Giving thanks: Gratitude journals cultivate positivity

Fargo - A morning run. Hot coffee. Sunshine.

Taking time to recognize the small (and big) things in life can help people sleep better, exercise more regularly and feel better about their lives as a whole, according to researchers at the University of California, Davis.

Keeping a gratitude journal or list is a way to acknowledge people and experiences that evoke positive feelings, and 22-year-old Taylor McAllister’s seen the effect it’s had on her life.

Inspired by a story she read online about a “grateful jar,” McAllister, of Fargo, started recording what she’s grateful for in a Google document on her computer two years ago.

For each entry, she lists at least five things for which she’s grateful. An entry from March 26, 2012 reads: Time flies when you are grateful. Today it’s chatting with Jen, napping, making lists, strawberry-banana orange juice, being alive and brooms.

The short, simple phrases don’t require a lot of time, and she writes them sporadically.

“I love it because there are so many negative pieces of news thrown at us during a day, it’s easy to get down and stay there,” she says. “I am a firm believer in giving yourself doses of positivity more frequently than our negative world we live in.”

McAllister’s thoughts align with those of positive psychology researchers. The positive psychology movement started roughly 20 years ago because there was a need to focus on positive things, like what goes right in life and what is involved in a happy life, says Mark Chekola, a former Minnesota State University Moorhead professor who’s studied happiness for more than 40 years.

Chekola points to celebrities like Oprah for popularizing gratitude journals. The talk-show host started a gratitude journal 17 years ago and calls it the most important thing she’s ever done.

“Oprah’s pretty powerful. When you have a celebrity doing it, that has an influence on people,” Chekola says.

Gratitude journal templates online guide people as they document their gratitude, and apps for smartphones take the writing out of the process, but the general idea is the same: Gratitude journals are a strategy for increasing happiness over time, according to positive psychology researchers.

Chekola likes the idea of expressing gratitude not only in a journal or list, but to a person.

“Write them a letter, and give it to them in person. It works amazingly well,” he says. “It’s a very positive thing both for the person who is expressing their gratitude and the person who is receiving the expression of gratitude. It really fosters connections.”

He also suggests people add why they’re grateful for items on their list, saying it can be useful to people when they’re deciding what path to take in life.

The frequency of gratitude journal entries depends on the person. Some researchers have found that people see the greatest improvement in happiness when they write in a journal once a week. Others have found that doing it once a day is best.

“Be flexible and realize that if it feels like a duty, maybe you’re doing it too often,” he says.

Periodically, Chekola lists what he’s grateful for, and has found it especially useful when he’s stressed.

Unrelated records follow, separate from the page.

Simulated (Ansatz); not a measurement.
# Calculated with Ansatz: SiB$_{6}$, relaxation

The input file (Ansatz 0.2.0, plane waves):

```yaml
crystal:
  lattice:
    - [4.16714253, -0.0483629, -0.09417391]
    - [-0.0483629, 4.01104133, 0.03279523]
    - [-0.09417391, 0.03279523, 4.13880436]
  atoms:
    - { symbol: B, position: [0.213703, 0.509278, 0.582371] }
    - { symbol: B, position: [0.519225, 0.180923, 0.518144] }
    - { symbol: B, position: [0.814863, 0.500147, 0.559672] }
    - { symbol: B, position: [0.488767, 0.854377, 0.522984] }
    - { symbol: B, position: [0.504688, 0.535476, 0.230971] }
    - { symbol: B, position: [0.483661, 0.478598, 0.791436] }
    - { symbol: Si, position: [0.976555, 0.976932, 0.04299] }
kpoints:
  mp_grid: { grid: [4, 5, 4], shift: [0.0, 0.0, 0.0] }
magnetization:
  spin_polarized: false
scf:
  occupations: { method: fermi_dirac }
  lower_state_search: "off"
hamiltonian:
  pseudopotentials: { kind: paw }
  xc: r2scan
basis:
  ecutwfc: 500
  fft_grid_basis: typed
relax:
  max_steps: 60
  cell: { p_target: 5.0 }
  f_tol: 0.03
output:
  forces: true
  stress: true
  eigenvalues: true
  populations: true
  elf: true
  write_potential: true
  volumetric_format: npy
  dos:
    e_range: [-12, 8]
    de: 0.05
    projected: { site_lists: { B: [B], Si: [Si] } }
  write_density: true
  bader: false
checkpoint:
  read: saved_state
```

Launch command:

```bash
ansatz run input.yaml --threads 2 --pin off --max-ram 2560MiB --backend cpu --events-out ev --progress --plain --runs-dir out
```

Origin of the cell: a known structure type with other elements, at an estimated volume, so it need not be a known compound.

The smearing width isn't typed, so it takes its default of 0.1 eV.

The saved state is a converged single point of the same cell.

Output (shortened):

“I think it helps us to reframe things in our lives because it can be so easy to focus on negative things,” he says.

He also likes to practice gratitude because it “takes us out of ourselves.”

“Sometimes people refer to it as a spiritual emotion or something transcendent. The general idea is that gratitude is something that takes us out of ourselves and connects us to something larger. It could be other people, it could be the world,” Chekola says. “Gratitude journals are a strategy to get us away from being too preoccupied with ourselves.”

Kelly Meyer of Moorhead says practicing gratitude helps her connect with people, even strangers. She’s kept a gratitude journal for seven years.

“Being in a place of gratitude, you start seeing how we’re all connected and how we can serve each other better just by being ourselves,” she says.

Meyer typically writes her entries before she goes to bed.

“It’s not just the will. It’s the practice,” she says. “If you want your body to be better, or you want to be better as an instrument, you take the time to do the work. The gratitude journal is kind of doing the work.”

Whether it’s through a gratitude journal, a list or a phone app, recognizing gratitude is an overwhelmingly positive practice, Chekola says.

“Gratitude is a way of focusing on ways in which your life is satisfying to you and ways in which you like your life. That can be really enhancing,” he says. “It’s often easy to be preoccupied with challenges and things that are negative.”

McAllister intends to keep adding to her gratitude list indefinitely.

“They are great for looking back on. That’s my favorite part,” she says. “If you love to write yourself letters, do it. If you love to type, start a document. If you’re into jars, do the jar thing. It’s totally up to you, because it’s your life and no one can tell you what to be grateful for or how to celebrate your life.”

Readers can reach Forum reporter Anna G. Larson at (701) 241-5525

Tips for starting a gratitude journal

• Don’t just go through the motions. Make a decision to be consciously more grateful.

• Don’t put pressure on yourself to write every day.

• Write when the mood strikes.

• Consider also explaining why you’re grateful.

• Focus on people rather than things.

• Don’t rush.

• Keep out the negative.

• Savor surprises by recoding them in the journal, as they tend to elicit stronger levels of gratitude.

• Don’t wait to start because you can’t find the perfect notebook.

• Find what works for you – whether it’s a list, a journal or a phone app.